12 Moreover, interest should be recalculated from December 5, 2007, as that is the date from which the respondent sought interest in its statement claim, and not April 1, 2005.
[106] I conclude that prejudgment and postjudgment interest should be in accordance with ss. 128 and 129 of the Courts of Justice Act, R.S.O. 1990, c. C.43.
CONCLUSION
[107] For the foregoing reasons, the following orders are made:
(a) Mr. Carmichael’s transfer of $687,291.69 to Ms. Tesolin on August 12, 2020 is declared to be void as being contrary to s. 2 of the Fraudulent Conveyances Act.
(b) Ms. Tesolin shall pay the sum of $467,945.69, together with prejudgment interest in accordance with s. 128 of the Courts of Justice Act, from October 1, 2023 to judgment, and postjudgment interest in accordance with s. 129 of the Courts of Justice Act, to the plaintiff.
(c) A tracing order is made in favour of the plaintiff to determine the ultimate recipient of the funds that originated with the plaintiff and were obtained by the defendants.
Section 178 of the Bankruptcy and Insolvency Act
[108] In the statement of claim, the plaintiff claimed a declaration that all monies due and owing to it by the defendants is a debt resulting from obtaining property by false pretences and obtained by fraud and falls within the provisions of s. 178 of the Bankruptcy and Insolvency Act, R.S.C., 1985, c. B-3. However, at trial and in counsel’s closing submissions, this claim was not pursued by the plaintiff and so I make no determination regarding same.

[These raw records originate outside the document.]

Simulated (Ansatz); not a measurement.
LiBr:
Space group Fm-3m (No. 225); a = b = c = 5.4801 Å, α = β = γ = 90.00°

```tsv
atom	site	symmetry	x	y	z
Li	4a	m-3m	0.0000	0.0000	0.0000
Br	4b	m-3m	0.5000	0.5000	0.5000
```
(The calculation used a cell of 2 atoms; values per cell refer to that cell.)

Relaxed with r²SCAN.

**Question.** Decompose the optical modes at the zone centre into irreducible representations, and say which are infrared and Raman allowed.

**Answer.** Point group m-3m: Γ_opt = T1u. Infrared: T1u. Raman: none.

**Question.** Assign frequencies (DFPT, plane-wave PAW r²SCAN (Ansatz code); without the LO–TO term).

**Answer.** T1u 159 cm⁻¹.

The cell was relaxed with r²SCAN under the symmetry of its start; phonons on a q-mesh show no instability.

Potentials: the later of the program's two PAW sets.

Ms. Tesolin’s Crossclaim against Mr. Carmichael
[109] No submissions were made with respect to Ms. Tesolin’s crossclaim against Mr. Carmichael. Accordingly, I make no determination regarding same.
COSTS
[110] I would urge the parties to agree on costs. If they are unable to do so, then costs sub-missions may be made as follows and submitted to the Sopinka Judicial Assistants to my attention:
(a) By May 25th, 2026, the plaintiff shall serve and file its written costs submissions, not to exceed three pages, double-spaced, together with a draft bill of costs and copies of any pertinent offers; and
(b) The defendant, Ms. Tesolin, shall serve and file her responding costs submissions of no more than three pages, double-spaced, together with a draft bill of costs and copies of any pertinent offers, by June 1st, 2026; and
(c) The plaintiff’s reply submissions, if any, are to be served and filed by June 8th, 2026 and are not to exceed two pages.
(d) If no submissions are received by June 8th, 2026, the parties will be deemed to have resolved the issue of the costs and costs will not be determined by me.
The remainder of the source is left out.